Look at it like this. Say you have a six round Swiss at Equilibrium Point. Your opposition will always look like this:

Erhnam

Erhnam

Necropotence

Necropotence

U/W

U/W

And you have a six round EV of eight (assuming two wins, two draws, two losses), no matter which of the above three archetypes you pick. Now say that there is a buzz about Hymn to Tourach and players have been timing out too much such that in a six round Swiss you can now expect these opponents:

Erhnam

Erhnam

Necropotence

Necropotence

Necropotence

U/W

Decks have the following EV:

Erhnam = 11

Necropotence = 6

U/W = 7

By the numbers, it’s a fantastic day to be playing Erhnam Djinn!

Now the numbers we are using are highly simplified. We are counting matchups in this model as wildly equivalent such that a 51% and a 100% deck advantage are counted equally and counting Swiss EV as a draw with every mirror and no non-mirror draws, which will never happen. But in real life, there is such a thing as templating.
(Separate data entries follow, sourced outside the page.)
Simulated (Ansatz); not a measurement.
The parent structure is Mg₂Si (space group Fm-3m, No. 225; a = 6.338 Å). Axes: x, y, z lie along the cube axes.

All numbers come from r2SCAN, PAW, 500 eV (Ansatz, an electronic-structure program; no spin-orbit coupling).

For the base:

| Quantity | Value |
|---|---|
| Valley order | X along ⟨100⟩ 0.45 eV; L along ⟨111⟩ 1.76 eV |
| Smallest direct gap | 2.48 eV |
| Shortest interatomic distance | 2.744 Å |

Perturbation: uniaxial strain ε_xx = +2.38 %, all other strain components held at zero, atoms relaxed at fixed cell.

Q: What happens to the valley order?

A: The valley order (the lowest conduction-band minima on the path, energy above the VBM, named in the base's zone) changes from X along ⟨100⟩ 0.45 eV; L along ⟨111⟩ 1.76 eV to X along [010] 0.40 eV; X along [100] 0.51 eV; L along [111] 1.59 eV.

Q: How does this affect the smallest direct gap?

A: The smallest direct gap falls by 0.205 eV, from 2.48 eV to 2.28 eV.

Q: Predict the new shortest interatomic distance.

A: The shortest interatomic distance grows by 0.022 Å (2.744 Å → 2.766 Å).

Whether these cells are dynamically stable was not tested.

Earlier I said that you will not choose Somber Hoverguard when you can play Myr Enforcer in any naturally occurring metagame. Yet many perfectly respectable players have done so, despite the fact that the block format is not overridden with Green Deck. Templating, whether the addition of Incinerate in 1996 or the addition of Somber Hoverguard in 2004, or any templating in between, works the same way.

Say there is an archetype you like and a card you like that could fit into that archetype. Whether you play that card or not is based on much more complicated percentages. Say that you love Necropotence and fear Whirling Dervish (stupid 1/1 for two always kills you). You elect to add Red for Lightning Bolt and Incinerate. This reduces your baseline ability to draw cards with Necropotence because of Sulfurous Springs, but also gives you more burn-based free wins against an opponent’s aggressive card drawing.

When evaluating deck templating, it is important to understand the concept of a non-zero sum game. That is, when you add Red to a a Necropotence deck and you now have an answer to Whirling Dervish, but now draw fewer with Necropotence, you don’t always beat Erhnam and always lose to other Necropotence decks; your matchup against Green goes up and your matchup against Black goes down, but rarely by the exact same measure. In our example you might see a net -5% in the mirror, but because you only fear Whirling Dervish out of an Erhnam deck and you now have 6-8 classes of removal that can contain the opponent’s four Whirling Dervishes you may have just transformed your 33% Erhnam matchup to 51%… They’ve still got game, but you’ve come a long way. Your matchup against U/W is about the same at say 66%. You wreck them less with Necropotence and disruption, but run cirlces around their Circles with your burn and have more sideboarded gas like Anarchy and Pyroblast.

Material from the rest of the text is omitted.